MDDM Scalping Lord Lepton
jbor
jbor at bigpond.com
Sat Jul 3 07:21:41 CDT 2004
on 29/6/04 10:48 PM, jbor wrote:
>> 1. If the issue is identifying the owner of the rifle then the fact that
>> Mason and Dixon recognise *the* scalp is the salient piece of information.
>> It's irrelevant that as the rifle is produced by Catfish it's described in
>> the text as "a Lancaster rifle". This reference occurs prior to the boys
>> seeing the scalp and then realising for sure *whose* rifle it is.
Note also that the owner of the scalp is conclusively identified as the
"owner" (681) of the rifle. M&D do react to the rifle, by the way:
Mason sees it first,-- then, tipped by his frozen silence, Dixon. (680)

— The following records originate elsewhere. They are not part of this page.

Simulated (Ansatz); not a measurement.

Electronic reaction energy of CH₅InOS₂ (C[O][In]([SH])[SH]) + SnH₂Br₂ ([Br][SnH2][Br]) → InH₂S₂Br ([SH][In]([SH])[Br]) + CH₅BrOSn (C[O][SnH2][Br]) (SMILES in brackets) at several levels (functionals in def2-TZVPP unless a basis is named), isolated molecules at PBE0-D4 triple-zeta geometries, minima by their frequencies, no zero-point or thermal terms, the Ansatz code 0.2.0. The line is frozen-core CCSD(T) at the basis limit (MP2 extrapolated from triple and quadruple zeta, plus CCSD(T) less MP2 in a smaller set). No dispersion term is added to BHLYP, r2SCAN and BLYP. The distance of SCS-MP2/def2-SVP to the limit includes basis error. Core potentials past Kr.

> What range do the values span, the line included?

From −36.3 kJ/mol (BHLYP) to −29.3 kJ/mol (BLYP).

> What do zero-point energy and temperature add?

And it's the narrator who tells us that Catfish is "packing a Lancaster
rifle" (680), which is what LeSpark has insinuated that Lord Lepton's weapon
is, or is modeled upon (429). On the strength of M&D's very strong reaction
when they see the rifle it's entirely reasonable to suggest that they do
recognise it straight away as the one they saw at Lepton's. I can't think of
any other reason why Dixon, "with a look of unsuccessfully feign'd
innocence", would ask about its "owner", and who else the boys might
recognise the scalp as belonging to (681).
>> 2. In Ch. 42 Mason contends that it is a Cape rifle, but Dixon avers that it
>> is an American rifle (428.12), and it is then the narrator, not LeSpark, who
>> confirms that Dixon is correct (429.4-5).
It had been argued that it is only LeSpark who says that it is an American
rifle, which is incorrect. Further, NB that the star on Lepton's rifle is
inverted (428) just like the one on the rifle in Catfish's possession (680).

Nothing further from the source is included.